You’ve been asked to take a fact witness deposition. Where do you start? Fact witness depositions can present challenges such as learning the case-specific and court-specific rules for your deposition, getting through a large number of documents in a limited time, and budgeting time to cover all relevant topics—all while dealing with an opposing attorney who may try to take advantage of your inexperience. While this article is not meant to be an exhaustive list of all the things to consider when embarking on your first fact witness deposition, here are some pointers to help the deposition preparation and deposition go more smoothly.
Details Matter—Familiarize Yourself with the Applicable Rules
At the outset, when preparing for the deposition, be sure to pull the applicable court order or rule governing depositions in your case. In some jurisdictions, in the absence of a court order, the court department handling the litigation will have rules posted on its website governing the discovery process, such as depositions, or the local procedures may apply. Knowing these rules at the outset is crucial because it will color the rest of your preparation for the deposition. For example, if the judge’s order mandates that all depositions cannot exceed three hours, that will affect the length and scope of your deposition outline and force you to refine the topics to only those crucial to your case. Details matter, including the location of the deposition.

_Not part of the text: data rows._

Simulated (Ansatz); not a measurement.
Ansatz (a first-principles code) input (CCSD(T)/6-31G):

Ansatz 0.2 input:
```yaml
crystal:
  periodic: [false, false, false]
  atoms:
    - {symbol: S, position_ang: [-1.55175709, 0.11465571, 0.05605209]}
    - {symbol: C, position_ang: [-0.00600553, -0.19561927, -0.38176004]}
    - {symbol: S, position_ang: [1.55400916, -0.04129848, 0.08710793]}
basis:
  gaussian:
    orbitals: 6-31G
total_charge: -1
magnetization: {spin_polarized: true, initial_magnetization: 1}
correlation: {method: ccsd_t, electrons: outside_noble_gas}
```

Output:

Last, in addition to the rules specific to your case or by court order, you should be familiar with any local quirks and rules for depositions in your jurisdiction. Unfamiliarity with these rules is an easy way for opposing counsel to detect inexperience. If they sense inexperience, they may try to take advantage of it. Anyone who has recently taken a deposition in Southern California is familiar with the “usual stipulation” that is rattled off at the end of a deposition. The most experienced attorneys are able to recite the stipulation off the cuff. Less experienced but prepared attorneys will have the stipulation written down at the end of their outline. In Southern California, you do not want to be the attorney who does not know what the stipulation is. The bottom line is that you want to make sure that you have checked all the local rules in your jurisdiction.
Thorough Investigation Can Reap Rewards
When preparing for a deposition, do not underestimate the power of good investigation and detective skills in uncovering crucial facts about the witness not otherwise available in the pleadings. Social media—which are worthy of a separate article—have an abundance of information about a fact witness’s background, affiliations, and interests, and can often include information that will support your themes or undermine your opposing counsel’s theories. Facebook, Instagram, and other social media websites may also have postings and comments regarding a plaintiff’s claims and claimants that should be considered as well. Pictures and comments on social media can sometimes expose weaknesses or factual inaccuracies in a party’s claims or defenses. Including such information during a deposition can strengthen your case for trial or settlement. Investigating a witness’s prior involvement in lawsuits can also be informative. Perhaps your witness has recent or pending bankruptcy proceedings that may be fueling the lawsuit or a criminal history related to the claims in the case. Even if such an investigation does not end up in your deposition outline, thorough investigation will invariably inform your deposition strategy and approach.
Know and Organize Your Documents and Exhibits
In fact witness depositions, attorneys often have a plethora of documents to go through with the witness. The deposing attorney should review and know all the documents relevant to the fact witness being deposed. This includes all references to the fact witness in plaintiff fact sheets, discovery responses, the complaint, other witnesses’ depositions, and other case documents. The deposing attorney should also go over all of the documents the witness brings to the deposition, as requested in the notice of deposition or other document requests, and mark such documents as exhibits. In addition, the deposing attorney should go back and check whether the document requests propounded before the deposition or plaintiff fact sheets encompassed everything needed for the deposition or whether a further document request or subpoena is needed before the deposition. Ideally, the deposing attorney would receive all the relevant documents weeks before the deposition date. If this involves a subpoena, you should budget for the subpoena response time in the jurisdiction, as well as a few additional weeks as a buffer to prepare and serve the subpoena and account for delays while the witness is gathering the requested documents.
So you have the stack of documents for your deposition—then what? While you are reviewing documents related to the witness, take the extra time to organize the documents in the order you intend to raise them with the witness—such as by incident, chronologically by date, or whatever method is appropriate. Fumbling around with a stack of potential exhibits during the deposition is frustrating and takes away valuable deposition time. Further, it throws attorneys off their rhythm and train of thought in asking questions and developing case themes, and it can fluster even more experienced attorneys. The more documents and potential exhibits you have, the more it becomes crucial to organize them beforehand.